DHAAK: Less than a month after electing a new parliament, Tunisians will vote Sunday in their first-ever open democratic presidential election, completing a tumultuous democratic transition begun with their revolution nearly four years ago.
The front-runner, Beji Qaid Al Sebsi, who turns 88 next week, leads a field of 27 candidates that includes former dissidents and political prisoners, former officials from the dictatorship, a millionaire football boss, and a female magistrate - the only woman in the race.
Al Sebsi has promised to restore the authority of the state and stability to a country that has struggled with economic malaise and a rise in Islamist terrorism since the overthrow of the autocratic president, Zine Al Abidine Bin Ali.
For many Tunisians, weary of two years of sometimes chaotic rule by the country’s Islamist party, Al Nahda, that followed the revolution, Al Sebsi is seen as a reassuring figure.

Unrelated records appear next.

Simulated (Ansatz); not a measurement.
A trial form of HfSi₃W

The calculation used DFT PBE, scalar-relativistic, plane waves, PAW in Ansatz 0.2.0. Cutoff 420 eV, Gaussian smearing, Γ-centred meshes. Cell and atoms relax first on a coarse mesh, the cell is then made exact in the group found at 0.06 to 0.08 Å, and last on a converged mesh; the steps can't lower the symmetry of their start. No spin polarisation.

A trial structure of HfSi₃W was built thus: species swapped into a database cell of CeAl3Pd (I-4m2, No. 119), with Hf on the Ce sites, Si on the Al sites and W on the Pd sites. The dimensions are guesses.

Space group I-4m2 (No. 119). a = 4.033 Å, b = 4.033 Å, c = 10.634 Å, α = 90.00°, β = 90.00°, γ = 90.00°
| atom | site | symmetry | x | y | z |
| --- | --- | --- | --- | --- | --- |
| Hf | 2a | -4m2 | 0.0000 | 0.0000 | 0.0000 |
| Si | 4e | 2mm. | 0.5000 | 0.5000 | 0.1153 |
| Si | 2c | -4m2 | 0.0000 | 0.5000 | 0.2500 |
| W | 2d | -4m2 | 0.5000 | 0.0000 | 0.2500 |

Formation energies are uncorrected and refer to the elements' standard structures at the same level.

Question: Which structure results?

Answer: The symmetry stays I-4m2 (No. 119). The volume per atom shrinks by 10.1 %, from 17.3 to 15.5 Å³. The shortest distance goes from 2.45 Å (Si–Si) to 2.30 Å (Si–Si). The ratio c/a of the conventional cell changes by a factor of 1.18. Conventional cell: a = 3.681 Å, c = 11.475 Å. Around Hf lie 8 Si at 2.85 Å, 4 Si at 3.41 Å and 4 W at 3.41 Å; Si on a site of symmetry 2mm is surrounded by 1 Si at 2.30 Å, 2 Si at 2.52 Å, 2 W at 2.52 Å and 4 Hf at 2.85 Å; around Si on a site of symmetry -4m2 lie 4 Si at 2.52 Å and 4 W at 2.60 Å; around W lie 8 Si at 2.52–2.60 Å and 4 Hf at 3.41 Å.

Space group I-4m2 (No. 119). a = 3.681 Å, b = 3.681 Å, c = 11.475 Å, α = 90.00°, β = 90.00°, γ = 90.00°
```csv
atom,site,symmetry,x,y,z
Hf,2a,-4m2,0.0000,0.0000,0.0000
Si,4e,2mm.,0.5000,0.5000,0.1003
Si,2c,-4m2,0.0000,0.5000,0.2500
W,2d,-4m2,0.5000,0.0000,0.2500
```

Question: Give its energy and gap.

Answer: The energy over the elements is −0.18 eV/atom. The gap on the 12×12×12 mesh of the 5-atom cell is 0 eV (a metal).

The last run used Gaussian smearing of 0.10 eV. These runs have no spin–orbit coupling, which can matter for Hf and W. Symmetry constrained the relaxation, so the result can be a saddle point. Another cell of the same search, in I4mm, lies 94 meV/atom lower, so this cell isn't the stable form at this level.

‘In this period we need him, his capacity and his expertise,’ said Tarek Bin Sulaimain, a retired printer, shouting over the cheers at a rally in Tunis, gulfnews reports.
‘He is the one who created the political balance. If not for him, things would have been worse.’
Al Sebsi is riding the success of his secular two-year-old party, Nida Tunis (Call for Tunisia), which gained the most seats in the legislative elections in October and will lead a coalition government.